Humans destroyed forests for thousands of years – we can become the first generation that achieves a world in which forests expand
Why has humanity destroyed such vast forests? And how can we bring this to an end?
For thousands of years humans have destroyed forests. At the end of the last great ice age, an estimated 57% of the world’s habitable land was forested.1 Since then, people in all regions of the world have burned and cut down forests. The chart shows this. The forested land area declined from 6 to 4 billion hectares. That means our ancestors destroyed one-third of the former forests – a forest area twice the size of the US was lost.
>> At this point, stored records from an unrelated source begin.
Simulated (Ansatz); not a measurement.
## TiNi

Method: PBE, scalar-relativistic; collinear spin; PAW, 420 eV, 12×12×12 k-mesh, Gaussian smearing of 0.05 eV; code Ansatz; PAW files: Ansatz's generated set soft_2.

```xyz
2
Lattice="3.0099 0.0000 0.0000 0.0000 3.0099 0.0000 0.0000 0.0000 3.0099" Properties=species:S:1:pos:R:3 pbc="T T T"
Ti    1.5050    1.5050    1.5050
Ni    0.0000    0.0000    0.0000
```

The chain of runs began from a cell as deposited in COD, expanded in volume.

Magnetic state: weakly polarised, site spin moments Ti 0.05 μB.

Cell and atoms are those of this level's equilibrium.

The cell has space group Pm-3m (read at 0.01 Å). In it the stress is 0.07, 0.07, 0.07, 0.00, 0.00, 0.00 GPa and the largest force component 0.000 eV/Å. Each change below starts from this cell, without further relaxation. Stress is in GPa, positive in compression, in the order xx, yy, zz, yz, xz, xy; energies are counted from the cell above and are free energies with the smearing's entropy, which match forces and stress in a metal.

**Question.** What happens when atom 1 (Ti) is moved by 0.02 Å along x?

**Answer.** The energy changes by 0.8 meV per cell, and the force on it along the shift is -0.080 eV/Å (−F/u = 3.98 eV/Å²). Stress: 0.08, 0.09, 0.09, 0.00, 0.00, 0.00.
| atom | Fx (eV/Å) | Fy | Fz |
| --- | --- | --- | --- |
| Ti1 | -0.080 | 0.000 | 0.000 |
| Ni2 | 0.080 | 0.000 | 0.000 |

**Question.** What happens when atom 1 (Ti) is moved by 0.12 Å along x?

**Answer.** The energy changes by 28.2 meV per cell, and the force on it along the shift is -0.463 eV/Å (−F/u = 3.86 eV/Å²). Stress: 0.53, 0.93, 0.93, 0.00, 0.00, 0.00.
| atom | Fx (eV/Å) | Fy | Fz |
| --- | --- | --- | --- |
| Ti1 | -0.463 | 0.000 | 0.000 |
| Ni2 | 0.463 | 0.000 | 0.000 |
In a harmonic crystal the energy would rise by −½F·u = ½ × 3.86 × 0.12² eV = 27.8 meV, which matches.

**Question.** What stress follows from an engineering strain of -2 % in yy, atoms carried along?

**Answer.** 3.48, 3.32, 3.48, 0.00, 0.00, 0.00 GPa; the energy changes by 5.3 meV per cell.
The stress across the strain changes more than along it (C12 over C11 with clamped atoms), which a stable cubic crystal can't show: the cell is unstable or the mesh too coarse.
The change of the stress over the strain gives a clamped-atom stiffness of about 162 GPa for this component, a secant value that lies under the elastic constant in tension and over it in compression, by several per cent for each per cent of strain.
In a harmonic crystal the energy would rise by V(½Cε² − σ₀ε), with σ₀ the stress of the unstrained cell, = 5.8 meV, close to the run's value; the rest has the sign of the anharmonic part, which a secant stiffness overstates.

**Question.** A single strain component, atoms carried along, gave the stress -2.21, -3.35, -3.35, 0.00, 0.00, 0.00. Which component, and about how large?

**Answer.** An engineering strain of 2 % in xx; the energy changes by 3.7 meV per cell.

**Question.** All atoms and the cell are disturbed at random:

There are two big reasons why humans have destroyed forests and continue to do so – the need for land and the need for wood:
- We need wood for many purposes: as construction material for houses or ships, to turn it into paper, and – most importantly – as a source of energy. Burning wood is a major source of energy where there are trees but no modern energy sources available. Still today about half of extracted wood globally is used to produce energy, mostly for cooking and heating in poor households that lack alternatives.2
- By far, the most important driver of the destruction of forests is agriculture. Humanity cuts down forests primarily to make space for fields to grow crops and pastures to raise livestock. We also cut down forests to make space for settlements or mining, but these are small in comparison to farming.
The land use for farming did not only come at the expense of the world’s forests, but also led to the huge decline of the world’s other wild spaces, the shrub- and grasslands. The chart shows this too.
In many countries forests continue to be destroyed. The series of charts shows this. In all of these countries the forest cover today is lower than three decades ago.3
Most of the forests that are destroyed today are in the tropics, some of the most biodiverse regions on our planet. Why is this happening?
The following chart shows what is driving the ongoing destruction of the world’s largest tropical forest: the Amazon. The expansion of agricultural land to raise cattle is the most important driver, by far.4
I wish this was more widely understood. Land use for agriculture is the main threat to the world's biodiversity.5
Most of the destruction of tropical forests is due to consumers in the region, but about 12% of the deforestation in the tropics is driven by demand from high-income countries. Beef-eaters around the world are contributing to the destruction of the Amazon rainforest.6
This huge impact of meat consumption on deforestation is also visible in the first chart that showed the history over the last 10 millennia – 31% of the world’s habitable land is now grazing land for livestock. This is an extremely large part of the world; taken together it is as large asall of the Americas, from Alaska in the North down to Tierra del Fuego in the South.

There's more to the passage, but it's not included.